On the topic of Citrus -- or maybe it would be kinder to compare it to Asago to Kase-san (with a slightly selfish bent): the show has a pretty obvious yuri tone. Akari does sometimes have fantasies about her and Sophie doing the "two brides" thing, and the intro theme is overloading on the word "chu". Akari's interest in Sophie is borderline sexual at times, even if it's the mildly "safe for teenagers" level of sexual -- you know, "mountains out of molehills" and all that. And even the later arrival, Ellie, is literally based on Elisabeth Bathory, and seems to have inherited her apetite for pretty girls. (Though thankfully, while she does like to bathe in blood, she isn't as fussy about said blood being drained directly from the source and into her bath tub while said girls are still alive.) Bottom line is; yuri fans will probably like Ms. Vampire Who Lives in My Neighborhood even more due to this.

Hinata Natsuki definitely adds to this love triangle/conga line thing, as she's also quite interested in Akari. Unlike the more ambivalent Akari, Hinata is a quite nice girl who, despite being kind of jealous of Sophie for having captured Akari's interest to this level, never treats her badly because of it. She also laments her "lack of femininity" (as the show puts it) because she can't cook or clean or do other "womanly" things. (I'm actually a bit unsure whether the show is joking about it or not.) Then again, she also has a tendency to steal her brother's snacks, so.... yeah. Gray area, probably. It's almost like the show doesn't want you to think too highly of anyone.

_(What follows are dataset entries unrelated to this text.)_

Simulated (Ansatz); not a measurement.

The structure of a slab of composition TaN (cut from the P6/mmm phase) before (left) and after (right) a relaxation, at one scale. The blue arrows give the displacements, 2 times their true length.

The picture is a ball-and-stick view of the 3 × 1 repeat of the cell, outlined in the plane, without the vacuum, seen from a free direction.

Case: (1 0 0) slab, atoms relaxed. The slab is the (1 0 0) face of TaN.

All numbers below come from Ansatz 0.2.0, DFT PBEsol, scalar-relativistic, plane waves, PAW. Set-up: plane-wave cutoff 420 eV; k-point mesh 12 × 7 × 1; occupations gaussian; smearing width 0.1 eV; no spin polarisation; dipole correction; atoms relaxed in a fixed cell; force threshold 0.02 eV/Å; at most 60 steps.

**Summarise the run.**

While some of the characters -- Akari's in particular -- might drag the show down a little, it does have a surprisingly well-thought out comedy bone. Most of the gags surrounding Sophie's vampirism -- or anyone else's, for that matter -- tend to be amusing, like the one where Sophie tells the story about the girl who turned her entire family into vampires, only to have to listen to their complaints about being turned after they started going bald or getting wrinkles, or in the little sister's case; before growing boobs. Sophie herself lies about her age, because hey, it's rude to ask a girl about her age, right? She stated to Akari's friends that she were 340 years old when she really was 360. How does a vampire act her age anyway, I wonder?

Granted, some of the jokes seem rather non-sequitor. Oddball situations are set up, like Sophie standing in for someone in class when she doesn't look like that someone at all, and it works out because of course it does. But only Sophie can look into the girls' history books and wax nostalgic about it, like the time Ellie took her to the execution of Marie Antoinette, because there was a time when events like that were considered "entertainment". You know... just in case someone out there thinks we are living in a world that's slowly going down the drain, here is why you are most likely wrong. Ellie even expected the modern age to improve on Iron Maidens, making them more efficient at extracting blood and being torture devices in general.

In a way, as cute as the show can be, that's how morbid some of the jokes can get, and I have a weird sense of respect for that. While I don't want to subscribe to overly cynical or depressingly nihilistic shows, I do love me some black humor from time to time, and Ms. Vampire Who Lives in My Neighborhood is pretty good at it whenever it wants to.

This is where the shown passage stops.